Thursday, October 8, 2020

I beg to differ Joe Rogan

 

I am a huge fan of Joe Rogan; however, he has repeatedly stated something in which I have a differing opinion.  Joe Rogan, and I am paraphrasing here, says that the difference between a cult and a religion is that in a cult the leader is alive and in a religion the leader is dead. I would like to offer my apologetics for Christianity to the discussion. 

My indefatigable truth - nobody would ever willingly die for a lie. Most people's argument against that statement has been that Muslim terrorists die for their religion.  That's fallacious reasoning and here's why.  Muslim extremists have no idea if their beliefs are a lie or not.  For that matter, neither do modern-day Christians, we have faith in the truth; we will not actually know until we die, which is the same for any other faith.  

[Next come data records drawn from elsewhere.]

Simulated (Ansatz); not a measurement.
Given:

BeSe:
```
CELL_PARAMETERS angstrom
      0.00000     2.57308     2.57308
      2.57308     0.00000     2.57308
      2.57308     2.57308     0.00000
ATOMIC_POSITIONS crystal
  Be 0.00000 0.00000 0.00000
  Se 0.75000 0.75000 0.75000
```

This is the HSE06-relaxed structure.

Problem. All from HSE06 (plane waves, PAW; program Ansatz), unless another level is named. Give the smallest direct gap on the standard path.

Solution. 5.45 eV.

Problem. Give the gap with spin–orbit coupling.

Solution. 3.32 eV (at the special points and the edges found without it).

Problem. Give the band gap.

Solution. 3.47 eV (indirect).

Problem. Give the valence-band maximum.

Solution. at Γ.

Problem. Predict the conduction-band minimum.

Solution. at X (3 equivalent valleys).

In the case of Jesus, there are several differences.  There is no arguing that the physical man existed and that there was a crucifixion. Two historians, both of which were alive in the natural lifetime of Jesus, wrote about Jesus and the crucifixion (a natural lifetime being a period in which Jesus would have lived had he not been executed).  Josephus, a Jewish historian, refers to the execution of Jesus by Pontius Pilate.  Tacitus, a Roman historian, referred to the same as well as referring to the early Christians in Rome. The natural lifetime context is important because people who actually knew Jesus were still alive during Josephus' and Tacitus' time.  There is no argument that the man Jesus existed during the timeframe that the Bible references and that he was executed (crucified).  The argument is over Jesus' divinity.  

Now, let's get to the point of nobody willing to die for a lie.  Of the twelve Apostles, who actually knew Jesus, all but one were martyred for their faith, some with more historical clarity than others. Other prominent disciples outside of the twelve who also knew Jesus were martyred.  Here is my argument - all of these men knew the truth, they knew whether or not Jesus was actually who he said he was, they were there during Jesus' life and resurrection.  Can you honestly say that these men would willingly be tortured and executed in very cruel ways if they knew that who they claimed Jesus to be was, in fact, a lie?  I have a hard time believing that, personally and intellectually.  Would you die for what you know to be a lie?  No, you wouldn't. The early Christian martyrs died because they knew the truth.  And that is my truth.   

EPILOGUE

There has been no credible anthropological or archaeological research that has disputed or dispelled the Bible, only confirmational findings.  To Joe's point that the early Christian bible was a product of the Church three centuries after the fact (the fact being Jesus, though the bible refers back many more centuries before Christ, mostly through the Jewish Old Testament), the church actually studied the documentation to determine authenticity and veracity just like scholars do today.  There were points of disagreement within the church; however, they came to a general agreement regarding what should be scripture and what shouldn't. And yes, they knew how to deal with the multiple translations (Hebrew, Aramaic, Greek, and Latin).